The provisions above do not prevent: (1) the payment of any dividend within 60 days after the date of declaration thereof, if at such date of declaration such payment complied with the above provisions, (2) the retirement, redemption, purchase, defeasance or other acquisition of any shares of Cablevision’s capital stock or warrants, rights or options to acquire capital stock of Cablevision, in exchange for, or out of the proceeds of a sale (within one year before or 180 days after such retirement, redemption, purchase, defeasance or other acquisition) of, other shares of Cablevision’s capital stock or warrants, rights or options to acquire capital stock of Cablevision and (3) the retirement, redemption, purchase, defeasance or other acquisition of any shares of CSC Holdings’ capital stock or warrants, rights or options to acquire capital stock of CSC Holdings, in exchange for, or out of the proceeds of a sale (within one year before or 180 days after such retirement, redemption, purchase, defeasance or other acquisition) of, other shares of CSC Holdings’ capital stock or warrants, rights or options to acquire capital stock of CSC Holdings. For purposes of determining the aggregate permissible amount of Restricted Payments in accordance with clause (2) of the first paragraph of this covenant, all amounts expended pursuant to clause (1) of this paragraph will be included and all amounts expended or received pursuant to clause (2) or (3) of this paragraph will be excluded; provided, however, that amounts paid pursuant to clause (1) of this paragraph will be included only to the extent that such amounts were not previously included in calculating Restricted Payments.
For the purposes of the provisions above, the net proceeds from the issuance of shares of Cablevision’s capital stock upon conversion of Indebtedness will be deemed to be an amount equal to the accreted value of such Indebtedness on the date of such conversion and the additional consideration, if any, Cablevision receives upon such conversion, minus any cash payment on account of fractional shares (such consideration, if in property other than cash, to be determined by our board of directors, whose good faith determination will be conclusive). If Cablevision makes a Restricted Payment which, at the time of the making of such Restricted Payment, would be in Cablevision’s good faith determination permitted under the requirements of this covenant, such Restricted Payment will be deemed to have been made in compliance with this covenant notwithstanding any subsequent adjustments made in good faith to Cablevision’s financial statements affecting Cumulative Cash Flow Credit or Cumulative Interest Expense for any period.

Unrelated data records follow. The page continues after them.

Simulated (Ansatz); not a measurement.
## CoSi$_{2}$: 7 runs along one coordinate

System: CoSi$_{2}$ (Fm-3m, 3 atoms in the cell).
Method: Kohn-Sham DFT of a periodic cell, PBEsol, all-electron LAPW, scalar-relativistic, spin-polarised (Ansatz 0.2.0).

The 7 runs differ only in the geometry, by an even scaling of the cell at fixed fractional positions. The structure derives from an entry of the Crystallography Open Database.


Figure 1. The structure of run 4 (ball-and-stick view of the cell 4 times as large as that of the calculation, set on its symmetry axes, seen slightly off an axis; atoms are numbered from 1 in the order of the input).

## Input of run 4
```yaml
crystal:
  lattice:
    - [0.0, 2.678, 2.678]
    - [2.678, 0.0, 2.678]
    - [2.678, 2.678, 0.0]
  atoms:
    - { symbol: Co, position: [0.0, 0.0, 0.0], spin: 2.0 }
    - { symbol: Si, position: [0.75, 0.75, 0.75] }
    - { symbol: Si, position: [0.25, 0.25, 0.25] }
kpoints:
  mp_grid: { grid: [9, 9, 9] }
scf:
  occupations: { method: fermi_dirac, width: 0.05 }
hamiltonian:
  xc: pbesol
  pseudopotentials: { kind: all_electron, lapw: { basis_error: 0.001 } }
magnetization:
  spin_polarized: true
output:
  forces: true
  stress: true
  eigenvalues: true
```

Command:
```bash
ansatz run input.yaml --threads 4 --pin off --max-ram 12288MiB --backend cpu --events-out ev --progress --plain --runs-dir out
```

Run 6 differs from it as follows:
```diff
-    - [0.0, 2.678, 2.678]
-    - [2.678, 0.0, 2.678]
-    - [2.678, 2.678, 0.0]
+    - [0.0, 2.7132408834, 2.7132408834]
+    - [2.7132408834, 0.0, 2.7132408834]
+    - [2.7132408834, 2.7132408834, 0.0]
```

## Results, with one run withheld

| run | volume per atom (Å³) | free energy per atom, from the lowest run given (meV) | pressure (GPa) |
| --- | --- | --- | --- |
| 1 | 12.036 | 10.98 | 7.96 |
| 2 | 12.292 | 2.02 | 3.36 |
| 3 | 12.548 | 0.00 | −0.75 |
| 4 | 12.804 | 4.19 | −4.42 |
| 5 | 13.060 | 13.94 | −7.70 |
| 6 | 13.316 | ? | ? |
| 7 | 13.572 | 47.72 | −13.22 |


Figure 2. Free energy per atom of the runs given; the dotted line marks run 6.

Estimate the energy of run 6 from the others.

As of December 31, 2009, we would have been permitted to make Restricted Payments of approximately $6.2 billion.
Limitation on Investments in Unrestricted Subsidiaries and Affiliates. The indenture provides that Cablevision will not, and will not permit any Restricted Subsidiary to, directly or indirectly, (1) make any Investment or (2) allow any Restricted Subsidiary to become an Unrestricted Subsidiary, in each case unless (a) no Default or Event of Default has occurred and is continuing or will occur as a consequence of the Investment or the redesignation of a Restricted Subsidiary and (b) after giving effect thereto, the Cash Flow Ratio is less than or equal to 9 to 1.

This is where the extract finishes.